In a 1990 lecture at The Heritage Foundation, Thatcher summarized her conservative political philosophy. She said that liberalism's approach to government and society was "fed by a mixture of high-brow dogma and low-brow self-indulgence." Ronald Reagan, she said, shared her philosophy, which is why he, too, cut taxes and began removing regulations that restricted free enterprise and risk-taking. America's economy, which had been stagnant, responded with the biggest post-war boom in history.
Such lessons have been forgotten, or deliberately suppressed, in Britain and America. The failure of strong conservative leadership has allowed Blair and his Labour Party to resurrect big government.
Thatcher spoke of self-restraint. The Blair government - which has also presided over same-sex "marriage" and child adoption by nearly any adult in any living arrangement - fears the words "no," "enough" and "no further."
Commenting on growing government, a Dec. 30 editorial in The Daily Telegraph said, "By bloating the state in this way, Labour has created a caste of people with a vested interest in pursuing certain policies. It doesn't much matter how we vote, nationally or locally, as long as decisions are in the hands of strategy coordinators and policy directors."
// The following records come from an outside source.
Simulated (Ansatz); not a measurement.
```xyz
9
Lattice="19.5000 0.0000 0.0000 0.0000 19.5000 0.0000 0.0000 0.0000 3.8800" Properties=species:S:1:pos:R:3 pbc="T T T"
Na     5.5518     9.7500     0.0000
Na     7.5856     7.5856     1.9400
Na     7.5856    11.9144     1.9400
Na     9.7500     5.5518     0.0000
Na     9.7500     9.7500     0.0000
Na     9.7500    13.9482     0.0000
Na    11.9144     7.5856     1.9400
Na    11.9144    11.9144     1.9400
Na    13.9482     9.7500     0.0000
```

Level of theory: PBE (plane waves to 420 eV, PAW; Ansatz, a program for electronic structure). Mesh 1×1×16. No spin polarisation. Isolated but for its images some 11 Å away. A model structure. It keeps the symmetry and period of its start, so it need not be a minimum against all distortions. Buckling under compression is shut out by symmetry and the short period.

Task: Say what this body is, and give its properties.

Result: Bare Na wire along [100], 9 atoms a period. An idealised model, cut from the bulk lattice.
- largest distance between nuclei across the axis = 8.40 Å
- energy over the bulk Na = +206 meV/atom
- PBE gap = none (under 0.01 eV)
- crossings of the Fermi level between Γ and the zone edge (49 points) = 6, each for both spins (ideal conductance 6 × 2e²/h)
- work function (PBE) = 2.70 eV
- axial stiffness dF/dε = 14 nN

Britain has retreated from the days of Margaret Thatcher, who said, "A man's right to work as he will, to spend what he earns, to own property, to have the state as servant and not as master. These are the British inheritance. They are the essence of a free country." The alternative is a less-free country, which is what Britain is again becoming.
Perhaps this is due to what was summed up by another "Thatcherism": "Many of our troubles are due to the fact that our people turn to politicians for everything."
In his New Year's address, Tony Blair strongly suggested he does not intend to discourage them.